I'm going to leave this to stand alone so that you can think about how it pertains to your entire argument.DrPraetor wrote:They of course made all the character concepts shitty but that isn't an inevitable consequence of such an equalizing treatment.
DRP wrote:This is a hell of a lot easier to arrange if you start from a basis point that each turn they spend in combat should involve a roughly[/b] equal contribution.
You fail before you even begin. Imagine for the moment that you have a Knights of the Round party: 5 characters who are all Paladins. This is a pretty damn effective party in 4e despite being incredibly non-standard. It goes to slow, grindy victories that are incredibly inevitable. But the emphasis here is on slow. Let's consider another party: 5 Assassins (or its equivalent). Also quite thematic, but this time whether it wins or loses, it does so in a short period of time. The defensively minded party wins or loses in more actual turns than the offensively minded party does.
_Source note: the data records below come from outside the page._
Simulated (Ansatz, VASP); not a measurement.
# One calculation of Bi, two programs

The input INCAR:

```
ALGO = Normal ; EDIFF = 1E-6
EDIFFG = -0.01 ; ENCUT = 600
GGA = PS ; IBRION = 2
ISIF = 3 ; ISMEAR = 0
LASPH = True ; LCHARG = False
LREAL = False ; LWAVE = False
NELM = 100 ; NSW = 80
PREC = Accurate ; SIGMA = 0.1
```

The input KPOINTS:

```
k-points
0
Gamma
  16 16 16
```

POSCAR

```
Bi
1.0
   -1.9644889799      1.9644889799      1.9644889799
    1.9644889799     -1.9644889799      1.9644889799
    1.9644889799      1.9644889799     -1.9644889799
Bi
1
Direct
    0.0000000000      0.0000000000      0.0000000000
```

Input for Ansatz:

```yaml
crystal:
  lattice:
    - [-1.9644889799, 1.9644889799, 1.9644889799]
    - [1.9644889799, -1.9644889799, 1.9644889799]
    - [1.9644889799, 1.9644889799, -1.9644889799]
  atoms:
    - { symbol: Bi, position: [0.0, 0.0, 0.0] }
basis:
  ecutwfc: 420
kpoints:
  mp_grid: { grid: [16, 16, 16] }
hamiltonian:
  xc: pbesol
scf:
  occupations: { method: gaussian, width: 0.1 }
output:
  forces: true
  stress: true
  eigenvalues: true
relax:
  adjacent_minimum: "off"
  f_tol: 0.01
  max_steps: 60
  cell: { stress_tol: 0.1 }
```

Even if the two teams have a precisely equal win/loss ratio, the fact that the Knights of the Round team took more rounds to achieve that record means that by definition the contribution per character per round was less in the Knights of the Round. The outcomes are the same, but the per-round output was definitely, unquestionably lower.
A system that tries to give equal contribution per round cannot work if characters are not given a strict time limit and the characters are not precisely equally focused on offense. In an actual RPG, this plan is a priori hopeless. It can only work in a Warhammer battle, where victory points are going to be tallied up at the end of a specific turn.
DRP wrote:The "everything at will" resource management scheme is a trap and it will always be a trap
I disagree. I think that the Warlock was pretty damn close to being functional. With a few more tricks and a less shitty Eldritch Blast, they'd be fine from 1st to 10th. Which is all I'd ask from any base class. I mean, think of how easy it is for them to be broken the other direction. At Will Charm Monster would damn near do it all by itself.
DRP wrote:and they are going to need abilities which are relevant in the world of the highest level spells the Wizard can cast - which is a hell of a lot easier if you just make them the same level.
No. It's not easier. Giving people abilities that are relevant when the Wizard gets his highest level spells is a necessity. But making them equal in any meaningful sense of the term is not helpful in this goal.
I mean sure, you can call the Hero's abilities that he picks up at 10th level "10th level Feats" just as you can call the Wizard's spells that he picks up at 10th level "10th level spells", but that is only a superficial - and ultimately meaningless - statement of equivalency. You can't actually transplant an ability directly from one set to the other and expect it to be even vaguely balanced. An ability transported from one ability list to another has wildly different synergies and may become wildly more or less powerful even if those ability lists are as bullshit as 4th edition's!
DRP wrote:Furthermore, this immediately implodes as soon as you hit whatever tier where people get multiple resource types.
I'm cutting off the rest of your paragraph because it is non-sequitur. However, I do fundamentally agree that things get super difficult as soon as you hand out multiple resource types. Not because of "fighters can't have nice things", but because the moment you do that you are no longer able to control the environment each ability lives in.
Abstractly, defenses like displacement (which give you a chance to avoid enemy attacks) and defenses like regeneration (which negate a certain portion of the attacks that get through) may be completely balanced. But if you separately have a rage bar (which powers up when you take damage), then obviously the synergy with regeneration is high and the counter-synergy with displacement is as well. If you separately have interruptable attacks (which can be negated if enemies attacks are not avoided), then synergy is strong with displacement and the benefits of regeneration are minimal.
Once you mix abilities from one environment into another environment there will be consequences. Most of the consequences will be clear and demonstrable synergies and counter-synergies between the different environments and abilities. You can limit those consequences partially or wholly by forcing the different ability sets to be chosen to cover non-overlapping magisteria. This is not necessarily something I support, but it's certainly a thing that could be done.
But mostly, I think that the transfer from Heroic to Paragon is going to be a clusterfuck beyond all reason. Where nominally there are hundreds and hundreds of possible Heroic/Paragon combinations you could have, but in reality a few dozen of those choices will be dramatically superior to the others. And not all of them will be as simple or obvious as "Berserkers should go Verdant Lord because it allows them to take and recover from a lot of damage".